Fullerö Bilvårdscenter (car care center) is much more than just a workshop. As the name suggests, they can assist with not only repairs and service, car care is also on their menu. Moreover, it is part of a budding business empire where a family has joined together and started no less than four companies at once. As if that wasn’t enough, it may also be a way into Swedish society for new arrivals.
Raham Sedaghat was only eight years old when he came to Uppsala from Iran with his mom, dad and brother Sam. Dad was an architect and self-employed entrepreneur and maybe that’s where Raham’s business interest was born. As he first became a flight engineer and then a train mechanic and eventually a logistics manager, the conversations in the family began to start business together. The result of the discussions is the Shoma Investment Group. In addition to Raham and his wife, his mother and brother are also part of the group. Besides the car workshop, they also run a consulting firm, a cleaning company, a financial company and a restaurant. After completing a project manager training and business development studies, Raham’s role within the group is to be the company developer and sounding board.
“We have a good business manager in each and every business venture, otherwise things would not work. At Fullerö Car Care Center we have a good workshop manager with a background as a program engineer, he has very good leadership skills but not so much experience in running a car workshop. We check up every day, so I can support him with my experience. “
Fullerö car care center is located just north of Uppsala. The premises are large, fresh and fairly newly built. Everything is neatly organized and in meticulous order, a legacy from Raham’s time in the aviation world, where ‘every screw is registered’. On top of the workshop is one of Sweden’s most successful car dealers, Nyare Bil. The location of the business is by no means a coincidence. Shomagruppen has seen the development opportunities in the area.
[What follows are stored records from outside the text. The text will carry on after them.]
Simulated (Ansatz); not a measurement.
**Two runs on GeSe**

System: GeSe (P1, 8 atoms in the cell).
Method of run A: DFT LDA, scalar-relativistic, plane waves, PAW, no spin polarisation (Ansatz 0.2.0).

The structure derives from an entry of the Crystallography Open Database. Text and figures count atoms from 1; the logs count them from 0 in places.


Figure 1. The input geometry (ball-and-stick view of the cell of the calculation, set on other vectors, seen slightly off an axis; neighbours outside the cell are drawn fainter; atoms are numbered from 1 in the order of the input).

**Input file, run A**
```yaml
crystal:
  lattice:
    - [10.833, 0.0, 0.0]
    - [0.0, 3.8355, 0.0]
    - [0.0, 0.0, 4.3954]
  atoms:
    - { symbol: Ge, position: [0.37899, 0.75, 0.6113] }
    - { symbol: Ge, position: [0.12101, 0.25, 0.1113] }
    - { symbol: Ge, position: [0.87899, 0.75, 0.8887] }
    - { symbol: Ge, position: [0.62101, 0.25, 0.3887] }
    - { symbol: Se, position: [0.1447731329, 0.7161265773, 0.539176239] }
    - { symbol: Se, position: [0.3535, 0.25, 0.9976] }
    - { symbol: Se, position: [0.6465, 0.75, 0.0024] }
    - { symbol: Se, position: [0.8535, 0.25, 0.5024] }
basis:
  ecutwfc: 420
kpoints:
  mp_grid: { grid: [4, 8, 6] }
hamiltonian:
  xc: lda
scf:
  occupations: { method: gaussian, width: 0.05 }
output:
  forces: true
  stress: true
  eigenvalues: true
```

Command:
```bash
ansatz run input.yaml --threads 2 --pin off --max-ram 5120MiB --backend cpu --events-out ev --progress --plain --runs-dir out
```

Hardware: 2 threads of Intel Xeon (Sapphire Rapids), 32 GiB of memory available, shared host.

“We have plans that span one, three and ten years ahead,” says Raham. “We opened in July but have already reached our goal of establishing a partnership with Nyare Bil. There isn’t another workshop for 14 km, if they recondition a car there it will be dirty again once it’s back for sale. It suits both us and them to have each other 20 meters away. ”
Nearby a new residential area is being built, where within ten years around 10,000 people will move in. In addition, a number of companies will establish themselves in the coming years which Raham hopes to sign service agreements with. The plans are ambitious and clear – Fullerö Bilvårdscenter wants a private and a company flow. To achieve this they will also need a sheet metal workshop and be able to take care of coat and plastic details. And that’s why they’ve joined Autoexperten.
“With our cooperation, we will be able to give our customers complete service. Within Autoexperten we have a supply of all the acquired skills, equipment and routine. We have hopped aboard an already highly functioning train. ”
Do you have other reasons for joining Autoexperten?
“There is no rival that can match the availability, backing and support Autoexperten gives us. When you establish yourself within a whole new industry it’s important to have the support of a group that has already done this multiple times. ”
Raham recalls the exact moment when he knew that Autoexperten was the right partner. “The first question I received was ‘what do you need?’. Other sellers gave me a brochure and told me what they were selling and what they needed. Everything was on their terms. Autoexperten tailored a solution specifically for us. They have helped us enormously in our establishment because the time schedule has been so tight. ”
In April, Shoma got access to their premises. It was originally built to be a truck wash and it took three months to renovate and prepare for opening. “We could’ve bought everything we needed for a car workshop in one go, but that would have required huge capital. With Autoexperten’s routine we could put up a plan for in what order we needed equipment and could build things up more smoothly.”
Raham and his family are engaged in charity projects and for instance support a school in Iran that gives street children the opportunity to get an education. And in many of their companies they employ new arrivals and people with immigrant backgrounds, who traditionally have a harder time getting employment.
“Jobs are the best way to get into society. Letting people feel that they earn and spend their own money. In a working environment, language is learned much faster than at school. You learn social codes in a completely different way. This is something we are dedicated to. When you have your own company, you have to be involved and shape a society that you believe in. We earn our keep by delivering a product to society and feel we need to give something back. But it is important to keep a balance, to find people with experience and language skills for the company and to combine with those who need to be channeled in to our society. Some of them stay just a few months before they find a better job. You get a sense of fulfillment knowing you have helped a person get into the labor market. I believe in karma.”